Woke up to more rain this morning. Took the dogs for a bike ride and they loved it.
Last night I watched the University of Arizona—Oklahoma State Sweet 16, B-Ball game. Before the game I started a new painting of the Fifth and Allen nighttime scene, bigger, more ambitious. Game was a real nail-biter. Everytime they went to a commercial (which was a lot), I would run over to the dining room table and lay in a wash. Game went right down to the last 2.3 seconds. Wildcats won, 79-78, on a clutch shot by Salim Stoudamire. The finish got me so jacked up I couldn't go to sleep. In fact I didn't eat dinner. Stayed up until midnite painting. Totally wired. Funny what sports can do to you. I kept saying, "It's just a game, they're just kids, they've had a good run, they'll learn more from defeat than victory, let it go." And then, "YESSSSSSSS!!! Salim!!!!” At one point I jumped over the couch, clapping loudly and yelling. Woke up Kathy, who came out and looked around the corner and said, "Are you alright?"
One of my favorite show biz stories is of Jim Nabors (Gomer Pyle ) who hit it big with the TV series Mayberry back in the 1950s. He kept an account in his small hometown bank, and would deposit his weekly checks (several thousand dollars) from the series there. One day, while home visiting his mother, he went into the bank and one of the local tellers couldn't help herself and said to him, "No offense Jim, but they sure pay you a lot for only working a half -hour a week."
Which leads me to my follow-up questions to John Apicella. I wanted to know how long he worked on the Seinfeld episode, what he got paid, etc. Here's his reply:
"The Seinfeld episode I was in is called 'The Tape,' and aired about 1994. I had eight or nine lines, but they trimmed it for air and I probably ended up with five or six.
"I think I got $1,500 with 'Guest Star' billing, 'top of show' for that era. 'Top of show' is the top pay for guest actors on a given show. Regulars make considerably more, from $10,000 to who knows what. Today, 'top of show' might be $1,800 or more for a sitcom. An hour episodic, like WEST WING, might pay $1,200 for one day, $5,000 for a week. The SEINFELD job worked a full week, (a comparable job these days would be a two or three day job with proportionately less pay).

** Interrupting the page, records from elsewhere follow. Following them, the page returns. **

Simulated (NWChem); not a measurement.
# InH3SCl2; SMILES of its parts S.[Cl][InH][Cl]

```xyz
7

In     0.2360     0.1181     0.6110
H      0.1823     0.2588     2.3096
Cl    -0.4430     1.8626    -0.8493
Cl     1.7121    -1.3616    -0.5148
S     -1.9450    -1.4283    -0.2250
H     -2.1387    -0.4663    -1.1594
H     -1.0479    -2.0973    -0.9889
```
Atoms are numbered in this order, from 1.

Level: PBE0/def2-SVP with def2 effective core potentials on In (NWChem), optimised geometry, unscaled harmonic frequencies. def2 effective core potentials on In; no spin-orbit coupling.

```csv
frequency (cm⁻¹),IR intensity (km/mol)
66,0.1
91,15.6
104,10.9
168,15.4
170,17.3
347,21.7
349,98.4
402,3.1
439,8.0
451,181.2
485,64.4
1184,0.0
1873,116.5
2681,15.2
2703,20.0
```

"The average sitcom week goes something like this: Day One, table reading and initial blocking and rehearsal. Day Two, table reading of revised script, completion of blocking and rehearsal, run-thru for the writers and producers. Day Three, rehearse re-writes, if any; polish blocking, run-thru for the network. Day Four, camera blocking (camera crew, no makeup or costumes). Day Five, Dress Rehearsal with camera, dinner break (dinner is provided, cafeteria-style) then Taping.
"The work day usually starts at 10:00 and you're done by 6:00. If you're in just one scene, you might have shorter days. Since my scene in this show was scene one, I was probably out of there by lunchtime on the first day, got called in later on Day Two, worked 10 to 6 on Days Three and Four, got called at 11:00 am on Tape Day and stayed until the taping was done (in case retakes were needed after the audience was released), until maybe 11:00 pm. When Tape Day goes longer than 8 hours, there is overtime, which can add up to a bundle. My $1,500 might have gone up to $1,750.
"First network rerun gets full fee (i.e., $1,750). Repeated network runs get reduced fees, syndication considerably less, cable (except premium-cable—HBO, Showtime, etc.) almost negligible. DVD payments are a percentage of actual sales, for SEINFELD, not too shabby.
"Sounds like a great gig—and it was—but keep in mind most working actors get maybe one job like that every month or two if they're really busy. What with reality shows, Canadian production, and middle-age, I haven't booked a TV job in nearly two years—that brings the average down a bit."
Speaking of Seinfeld, the actor who played his dad (there were three or four, but he was the one most identified with the show) just died and one of my mysterious blogger pals, "Scoggin," sent me to this bizarre site which tracks dead people (Our Daily Dead) and gives you links to buy the dead people's stuff (perhaps as a bad omen, True West magazine is linked). Check it out at:
Trying to finish three paintings for the Virgil Earp shooting today. Need to go home and wrap them up. Gus is making a cool little map of where the shooters hid their horses and where they shot from.
"Our children give us the opportunity to become the parents we always wished we’d had."
—Louise Hart, who should have added, "and our children bond with their grandparents and wish they had been raised by them, and so it goes."